Council Leader Highlights Housing Crunch

PUBLISHED MARCH 4, 2008

While City Council Speaker Christine Quinn may have been speaking in jest when she said during her State of the City address that “if we don’t do something soon, public toilets ... may well be the only new housing available to the average working family,” the implication was quite clear—the state of city housing has reached a critical point.

Quinn devoted much of her Feb. 12 address to the issue of affordable housing—a theme on which she also spoke extensively in her address last year. Her speech included proposals for several new initiatives aimed at easing what is now a citywide affordable housing crunch, one of which would lower the cost of housing for middle- and lower-income renters.

“The single biggest complaint I hear from New Yorkers is the skyrocketing cost of housing and the devastating impact it’s having on our middle class,” Quinn said. She applauded “several historic pieces of legislation to preserve and upgrade the limited supply of affordable housing” that have been passed this year, as well as Mayor Michael Bloomberg’s continued support of his New Housing Marketplace Plan, which has already financed 40 percent of the 165,000 rent-controlled units to be built and preserved by 2013.
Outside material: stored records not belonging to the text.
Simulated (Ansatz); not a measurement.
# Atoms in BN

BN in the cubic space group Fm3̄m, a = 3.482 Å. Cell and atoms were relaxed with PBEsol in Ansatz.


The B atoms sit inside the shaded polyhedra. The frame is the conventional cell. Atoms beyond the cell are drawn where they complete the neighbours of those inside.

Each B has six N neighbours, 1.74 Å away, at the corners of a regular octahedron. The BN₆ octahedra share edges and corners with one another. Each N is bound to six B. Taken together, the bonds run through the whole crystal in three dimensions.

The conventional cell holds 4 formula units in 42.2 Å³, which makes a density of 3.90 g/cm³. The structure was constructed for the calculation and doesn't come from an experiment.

But much of the address centered on the changes still to be made, and Quinn highlighted the housing struggles of the middle class in addition to the lower class.

“We can’t expect to keep a strong middle class here in New York or provide opportunities to immigrant families if we make the city literally uninhabitable for them,” she said.

Toward this end, Quinn pushed for legislation that would create the Renters Tax Credit, an initiative proposed in her 2007 address that the Assembly did not approve. The plan would provide New York renters, who make up about two-thirds of all city residents, with a $300 tax break that could benefit as many as 1.1 million tenants who have suffered from rising property taxes.

Quinn, who has been working to implement affordable housing initiatives since her time years ago as a tenant organizer, cautioned, “If we are going to hold on to our middle class and those striving to join it for the long term, we have to expand our focus and even the definition of affordable housing.”

Perhaps the most important proposal is Quinn’s citywide Mitchell-Lama plan, which would increase the number of Mitchell-Lama buildings, which provide affordable rental and cooperative housing to moderate- and middle-income families. According to the city’s Department of Housing Preservation and Development Web site, there are currently 107 such developments, containing approximately 47,000 units.

Quinn has selected Maxine Griffith—Columbia’s executive vice president for government and community affairs and former Department of Housing and Urban Development assistant deputy secretary—to lead a “high-level task force” to develop a blueprint “with detailed and doable recommendations on how best to deal with this complex challenge.”

The task force and plan are both in very early stages, and Quinn’s office could not comment on when either would be revealed. Quinn did say her goal was “to unveil our next generation Mitchell-Lama plan this fall and to have the commitment and resources next year to begin implementing it.”

“This is one of the most critical issues facing our city, and I’m honored to represent the University in an effort to build on the work of the Bloomberg administration and to bring creative solutions to the table,” Griffith said. “Preliminary planning discussions have been fruitful—as those continue and as the task force becomes fully constituted over the coming weeks, we hope to engage the broader campus community in this critical effort.”